Okke Ornstein, Panama’s criminal defamation laws,
the Panama Papers and their business context
by Eric Jackson
Panama is under worldwide economic pressure because a law firm, one of whose partners was President Varela’s minister without portfolio and right-hand man, was shown to have as one of its principal business activities the hiding of the proceeds of many criminal activities, tax evasion most of all but also a lot of bribery and theft of public assets by politically connected individuals (among other rackets). The response that all of this is legal under Panamanian law and the real crime is the disruption of attorney-client privilege inherent in the massive document leak leaves most of the world unmoved.

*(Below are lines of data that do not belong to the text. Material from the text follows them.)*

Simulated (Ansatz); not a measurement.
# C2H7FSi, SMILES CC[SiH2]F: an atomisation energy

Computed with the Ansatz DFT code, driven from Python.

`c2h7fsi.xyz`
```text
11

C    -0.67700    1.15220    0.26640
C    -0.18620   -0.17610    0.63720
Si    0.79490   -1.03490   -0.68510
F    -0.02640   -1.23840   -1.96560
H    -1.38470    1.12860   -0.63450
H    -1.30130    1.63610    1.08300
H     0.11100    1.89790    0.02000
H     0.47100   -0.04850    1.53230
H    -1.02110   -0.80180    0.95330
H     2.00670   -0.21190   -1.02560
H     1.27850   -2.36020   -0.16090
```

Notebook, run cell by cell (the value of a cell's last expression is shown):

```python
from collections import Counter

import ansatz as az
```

Now, as human rights activists from around the Americas gather in Panama for the hearings of the Inter-American Human Rights Commission at the same time as journalists and anti-corruption activists from around the world gather for an anti-corruption summit here, Panama has jailed Dutch journalist Okke Ornstein for unflattering stories about a Canadian career criminal, Monte Friesner, who has been represented by the law firm of Panama City mayor José Isabel Blandón, who is also a member of President Varela’s Panameñista Party. Friesner has deployed fake news specialist Kenneth Rijock, and various folks of the alt-right persuasion have piled on, to hail Ornstein’s imprisonment. One thing that they have not done, however, is point out any particular thing that Ornstein wrote about Friesner and demonstrate that it was untrue.
The news in Brazil is pausing for a moment of shock and morning following the world-class tragedy of one its soccer teams’ demise in a plane crash near Medellin. Put on hold for just a moment — but actually we can expect that certain things will continue to move in order to take advantage of a window of opportunity when the Brazilian press and public are not paying attention — is the drumbeat of corruption investigations and political scandals that’s rocking Brazil with no end in sight. The apparent defeat of a proposed impunity law means that the books will not be quickly slammed shut and the testimony silenced. That means that jailed Marcelo Odebrecht is going to testify for the public record about bribes paid by his giant construction company to Panamanian public officials, corporate records sent to Panama to disappear and illegal financial transactions laundered through chains of shell companies set up by Panamanian lawyers. The defeat of the immunity proposal means that even more Brazilian politicians — the folks behind the impeachment of former President Dilma Rousseff and installation of current President Michel Temer — are going to fall and it’s a very good bet that many of their stories will involve bribe money laundered through Panama.
And so it is and has been in Pakistan and Spain and Iceland and Malta and so many other jurisdictions.
The Varela administration’s response? A new law providing that whatever crimes involving corruption by companies doing business with the Panamanian government that are proven in other countries’ courts didn’t happen because the Panamanian courts that avoided looking at these companies did not rule against them. Such a convenient policy, given US, Italian and Brazilian courts’ and prosecutors’ revelations about the bribery of Panamanian public officials.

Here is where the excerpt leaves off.